ORVal I The Outdoor Valuation Tool
VIEW FULL RESOURCEThe Outdoor Recreation Valuation Tool – known as ORVal is a freely accessible web-based tool that predicts the number of visits to existing and new greenspaces in England and Wales. It takes this data and provides an estimate of the welfare value of those visits in monetary terms.
What can ORVal do?
The National Lockdowns in 2020 and 2021 made many of us re-evaluate the spaces we occupy. Inside our homes, many of us changed our kitchen table into a home-school, or a spare bedroom into a workplace. And in our local neighbourhoods private gardens, public green spaces and beaches became places for exercise, wildlife watching and meeting family and friends more safely.

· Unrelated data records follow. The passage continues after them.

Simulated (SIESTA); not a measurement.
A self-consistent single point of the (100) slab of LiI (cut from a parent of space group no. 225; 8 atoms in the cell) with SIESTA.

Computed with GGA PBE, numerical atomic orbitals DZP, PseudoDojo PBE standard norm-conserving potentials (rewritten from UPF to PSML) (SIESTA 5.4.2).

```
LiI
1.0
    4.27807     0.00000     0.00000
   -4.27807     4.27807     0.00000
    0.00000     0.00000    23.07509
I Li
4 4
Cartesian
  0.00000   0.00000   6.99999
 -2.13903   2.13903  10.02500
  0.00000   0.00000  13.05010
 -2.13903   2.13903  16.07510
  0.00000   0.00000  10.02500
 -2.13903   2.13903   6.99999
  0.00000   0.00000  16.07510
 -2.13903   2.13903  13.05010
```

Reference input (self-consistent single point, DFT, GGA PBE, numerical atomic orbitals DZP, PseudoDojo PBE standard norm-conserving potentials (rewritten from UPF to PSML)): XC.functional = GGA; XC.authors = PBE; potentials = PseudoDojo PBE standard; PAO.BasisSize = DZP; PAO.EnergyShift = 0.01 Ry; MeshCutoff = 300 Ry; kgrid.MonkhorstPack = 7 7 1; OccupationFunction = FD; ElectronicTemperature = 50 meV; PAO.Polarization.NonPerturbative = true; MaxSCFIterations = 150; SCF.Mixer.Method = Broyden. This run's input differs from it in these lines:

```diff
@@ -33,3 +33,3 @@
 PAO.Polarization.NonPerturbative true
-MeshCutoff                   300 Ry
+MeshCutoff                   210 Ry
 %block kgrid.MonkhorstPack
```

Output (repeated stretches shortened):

Our collective appreciation of local parks, woodlands and green spaces seems to have grown stronger. The health and wellbeing benefits of these spaces have become clearer to us. But how would we go about ascribing a value to these benefits? How could we calculate the full value of these spaces and places for individuals, communities or organisations to make decisions about protecting or changing them?
How might this help?
ORVal aims to do exactly this. The primary purpose is to provide information that might be useful to government, businesses and communities in understanding the benefits that are derived from accessible greenspace in England, for example, as part of strategic or project appraisal, policy evaluation or natural capital accounting.
ORVal is likely to be of use to the following groups and organisations:
Local communities
Local authorities
Land managers
It seeks to quantify the recreational value of green space in England and Wales, allowing users to test the impact of changes to existing sites or the introduction of new sites on this value. It can provide quantifiable data to inform decision making processes when land use change is being considered.
The ORVal tool allows users to access the power of this tool through a map-based web interface. It also allows users to learn something about the nature of different sites mapped; it provides a large variety of additional layers that users can display on the map. Those layers provide information on the land cover, land uses, water margins, special designations and points of interest to be found in or near each recreation site.
ORVal has three key functions allowing users to:
– explore the usage and welfare values that are generated by currently accessible greenspaces. Welfare values can be viewed at individual site level or aggregated by regions.
– estimate how usage and welfare values might change if the characteristics of a recreational greenspace were changed.
– draw new recreation sites on the map, define their characteristics and estimate the usage and welfare values that might be generated by creating that new greenspace in that particular location
ORVal recently featured in the UK Government’s 25 Year Environment Plan where the government commit to:
“Continuing our ground-breaking work with Exeter University to update the world-leading Outdoor Recreation Valuation Tool (ORVal) in 2018.”